You do have a point here. Remember DH pre-orders sold out months before the game was actually printed....then BL sold the entire thing to FFG.

I mean...you HAVE a winner...you just sell it off and wash your hands of it?

As a Capitalist, I just find it weird that they don't support their own IP...especially when the product sells out! So what if FFG "made" it? They're collecting some sort of Royalty I assume. They can't spare one rack to hold half a dozen books in their stores? It's just odd.

Maxim C. Gatling said:

You do have a point here. Remember DH pre-orders sold out months before the game was actually printed....then BL sold the entire thing to FFG.

I mean...you HAVE a winner...you just sell it off and wash your hands of it?

As a Capitalist, I just find it weird that they don't support their own IP...especially when the product sells out! So what if FFG "made" it? They're collecting some sort of Royalty I assume. They can't spare one rack to hold half a dozen books in their stores? It's just odd.

You're basing your assumptions a bit too much on hindsight right now.

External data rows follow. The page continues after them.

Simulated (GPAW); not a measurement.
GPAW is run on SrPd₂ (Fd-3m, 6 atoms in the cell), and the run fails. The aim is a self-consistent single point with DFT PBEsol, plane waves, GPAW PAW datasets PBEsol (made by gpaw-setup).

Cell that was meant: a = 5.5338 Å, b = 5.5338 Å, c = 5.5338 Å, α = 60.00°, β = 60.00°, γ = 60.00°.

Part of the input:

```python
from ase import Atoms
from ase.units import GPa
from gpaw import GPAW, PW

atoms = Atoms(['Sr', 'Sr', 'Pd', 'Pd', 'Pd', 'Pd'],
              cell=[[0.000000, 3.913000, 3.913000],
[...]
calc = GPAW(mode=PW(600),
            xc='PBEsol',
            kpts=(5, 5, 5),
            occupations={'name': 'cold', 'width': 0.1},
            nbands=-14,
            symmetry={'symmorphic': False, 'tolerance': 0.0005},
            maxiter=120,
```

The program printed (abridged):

Back then the GW group had to do some serious downsizing due to their financial situation. It wasn't just Dark Heresy that had to go, but the production of WFRP and other productlines as well.

At the time, it probably was the right decision to make. Sometimes you just can't keep production of certain goods around because it might sell well in the future...

You're probably right there. The decision to farm it out was probably months before, but after BL had done most of the footwork.

However, I've been thinking... Why not a Rogue Trader army for 40k? They had army lists for them at one time..(back in the Book of the Astronomicon I believe).

Heck, I'd buy the Codex. Think of it...a highly convertable plastic kit with bits to make a Rogue Trader (or three) and each of the "Henchmen" Archeotypes. Figure it'd be a $40-$50 kit. Then troops, a.k.a. Space Marines and IG.

That way you have minis that could be used for 40k, DH, INQ, and RT. I think it's a winner. Naturally, Dark Eldar and both of the Inquisitor armies are already slated for re-vamping, so if it ever happened it'd be at least a year in the making.

I'm getting ready to start on a rogue trader's private army conversion for tabletop 40k. I'm going to utilize a lot of fantasy Imperial peices and a lot of IG peices to create a rag-tag crew of heavily armed space-pirate-looking guys, complete with a rogue trader and is bizzarre entourage. I'll probably use the witch-hunter army list, and just take troopers instead of Battle sisters. I might even use an Eldar Pathfinder or two as snipers or assassins. I may use an aquila lander or a arvus lighter as a center-piece.

Maxim C. Gatling said:

As a Capitalist, I just find it weird that they don't support their own IP...especially when the product sells out! So what if FFG "made" it? They're collecting some sort of Royalty I assume. They can't spare one rack to hold half a dozen books in their stores? It's just odd.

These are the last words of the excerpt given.